The Foxconn “empire” is the world’s largest outsourcer for the production of electronic goods for major international corporations such as Apple, Dell and Nokia. In 2009, the company exported $US59.3 billion of manufactured products—larger than the annual exports of middle-sized economies such as Finland and Portugal.
The vast majority of Foxconn’s 900,000-plus employees are between the ages of 16 and 24. The report found that many workers are student interns, highlighting the role of schools as labour agents for the country’s sweatshops. In Foxconn’s Kunshan complex, for instance, there were 10,000 students over the summer holidays, out of a total workforce of 60,000.
Most student interns are from technical schools. Aged between 16 and 18, they are forced to work on the assembly line for up to 2 years. With no contracts or legal rights, the interns are on the lowest monthly pay of 1,200 yuan ($US180). Students are illegally forced to work overtime and night shifts. Ten-hour days without overtime pay are common.
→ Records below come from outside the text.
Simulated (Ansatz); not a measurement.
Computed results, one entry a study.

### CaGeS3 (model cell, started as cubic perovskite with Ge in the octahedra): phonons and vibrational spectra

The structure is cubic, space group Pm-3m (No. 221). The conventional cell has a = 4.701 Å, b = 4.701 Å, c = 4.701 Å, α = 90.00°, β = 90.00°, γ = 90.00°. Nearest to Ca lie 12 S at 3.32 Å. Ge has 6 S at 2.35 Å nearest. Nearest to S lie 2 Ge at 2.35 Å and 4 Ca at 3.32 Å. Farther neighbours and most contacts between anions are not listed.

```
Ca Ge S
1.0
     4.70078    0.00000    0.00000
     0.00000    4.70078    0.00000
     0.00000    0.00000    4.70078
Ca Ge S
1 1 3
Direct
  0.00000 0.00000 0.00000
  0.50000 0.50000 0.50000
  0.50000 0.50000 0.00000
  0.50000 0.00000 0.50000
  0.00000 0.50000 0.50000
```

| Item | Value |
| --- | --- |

In 2006, the education ministry issued a regulation that gave the green light to employers to exploit school interns in the name of “combining study with work”. Under conditions in which spending on public education has been slashed, many schools rushed to send students to work as a means of getting additional revenue. The schools receive a fee for their “cooperation” with private businesses.
Students are only the most exploited Foxconn workers. Surveys showed that 73.3 percent of employees work 10 hours or more a day. Average overtime is 83.2 hours a month—an obvious breach of the official labour laws, which limit monthly overtime to 36 hours.
Moreover, by setting unrealistic workloads for each shift, Foxconn forces workers to carry out “voluntary overtime” without pay until the quotas are met. The investigation found that since the scandal over suicides, Foxconn has only intensified workloads, in the name of cutting overtime hours.
A worker from the giant Longhua complex in Shenzhen explained: “Simple, you must finish in five days what was for six days, because the company is not stupid enough to delay its orders to keep workers’ overtime short. In other words, the order is the same, the production time has been shortened, and naturally our output in a given time has increased. The exploitation of us has been intensified.”
The report detailed the impact of this speedup. Under the increased pressure, 12.7 percent of workers experienced fainting spells, 24.1 percent of female workers had irregularities in their menstrual cycle and 47.9 percent of workers complained of mental stress.
As a result of their low pay, most workers are forced to live in crowded factory dormitories. On average, each worker has a space of about two square metres. They rarely talk to each other as they are too exhausted. The food is poor. In the words of one worker, you must learn that eating is to fill your stomach, not for taste. Diarrhea caused by poor hygiene is common.
Most cannot afford the company’s celebrated entertainment facilities, which include swimming pools and cinemas. They spend their little free time online. According to the report, the result is the “alienation of workers, causing collective damages to workers’ psychology” and leading to suicides.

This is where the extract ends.